DevOps
There’s quite a lot now on the internet about “devops” – combining development and operations work to increase flow and reduce problems
- Google search for Kanban + Devops
- Links I’ve tagged “devops”
One of the key features of this approach is the idea that above a certain threshold of estimated duration, all operations work has to be included in the kanban board for visibility and flow management.
For example see these meeting notes from a DevOps conference in Ocean View, June 2011, where Lonely Planet shared their experience of this, with a threshold of 30 mins – i.e. any servicedesk issue which takes more than 30 mins gets moved to Kanban
I had a brief exchange on Twitter with Dominica DeGrandis, one of the DevOps leading lights, in which she confirmed that in her experience 1 hour was the most common point where teams found that the visibility and sharing was worth more than the overhead of putting into Kanban. This happens to be the pragmatic transition point adopted by the team I am coaching.
SLAs are a Problem!
Intuitively a follow up step will be to look at how this approach affects traditional service desk SLAs. I’m not a great fan of SLAs, as they tend to focus on failure and what happens after a failure – I’d rather that a service “just worked” and that resources went into keeping it that way.
I’m particularly disenchanted with the idea of SLAs when they are applied between two departments of the same business, not least because they stimulate the wrong sort of behaviour, in particular the chasing of local optima. The SLA-driven approach also encourages managers on the “consumer” side of the agreement to pay no attention whatsoever to systemic problems of their own making, to the ultimate detriment of the overall firm.
Having just read Bob Marshall’s Marshall Model of Organisational Evolution I can see that the frustrations I am expressing are a factor of the transition zone between the Analytic and Synergistic organisational mindsets.
I find John Seddon another source of stimulating ideas, and his piece on “Why do we believe in economies of scale?” has some particular insights to how the SLA mentality creates organisational waste.
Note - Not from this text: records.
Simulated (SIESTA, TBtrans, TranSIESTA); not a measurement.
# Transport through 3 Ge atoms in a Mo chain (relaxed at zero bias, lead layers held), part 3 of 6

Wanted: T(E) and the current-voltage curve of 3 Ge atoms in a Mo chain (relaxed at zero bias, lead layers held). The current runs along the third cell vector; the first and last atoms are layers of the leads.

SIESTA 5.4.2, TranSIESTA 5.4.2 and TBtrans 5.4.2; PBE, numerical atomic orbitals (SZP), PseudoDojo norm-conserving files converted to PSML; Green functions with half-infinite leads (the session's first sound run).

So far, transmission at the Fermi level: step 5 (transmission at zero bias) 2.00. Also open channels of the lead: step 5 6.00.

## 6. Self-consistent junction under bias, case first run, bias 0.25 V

I humbly offer a few more thoughts to the debate:
- “Incident management” as a process is focused on failure, and managing the impact of failure rather than removing the causes (and yes I know there is a whole other ITIL process of “Problem Management”)
- SLAs focus resource on local optima (fix this incident for this user) rather than on the “best value for the whole firm at this time”
- Incident management systems tend to accumulate backlogs of failure demand which represent inherent waste, and which also clog flow making the work to address underlying causes inherently less efficient
- Efforts to create a synergistic “OneTeam” approach focused on flow are undermined by too much interrupt-driven work. Integrating the interrupt-driven work into the flow gives a much better sense of how to “add the most value possible right now”
The way I explain this to colleagues is usually along these lines:
The business has invested a fixed amount into IT development & support
Usually (especially in small / medium business) there is a constraint within the technology team
Therefore the best value to the business from that investment is through:
- elevation and exploitation of the constraint
- reducing lead time
- prioritising based on economic cost of delay
All of which are delivered by a tuned Kanban system.
To make sense of this we need to educate ourselves and our colleagues about the systemic dysfunctions caused by trying to force a system to work faster than the constraints allow. It often takes time – for far too many people from the Analytic mindset the first response is “they just have to work harder”
How about you?
I’d love to hear from other people grappling with these issues – please comment here or tweet me (@Synesthesia)

July 15th, 2011 at 13:40
It seems to me that your experience and thus your recommendation is derived not from SLA’s inherently – but with dysfuntional implementation and management of SLA’s.
I think you will find more opportunities to help IT teams by coaching them on how to enable functional and positive service level management. But instead, your post suggests that we throw SLA’s out completely and hit the reset switch on that paradigm.
My feedback is 2-fold:
1). Massive changes are harder to adopt that small incremental changes. That’s gonna be a challenge for you proposal.
2). There’s a legal consideration for the majority is SLA’s which you would be naive to ignore or dismiss.
Try rearranging “The Wheel”, instead of reinventing it.
July 15th, 2011 at 16:25
Interesting counter-view: are you seeing it from the supplier or customer’s perspective?
September 27th, 2011 at 11:26
I believe a lot does depend on the implementation (or lack of) help desk service level agreements as Mark says. The supplier should adapt to the clients needs but both sides need to come together and compromise.
Issue fixing is always going to be based on failures – without these how do we know that there is a serious issue which needs immediate attention?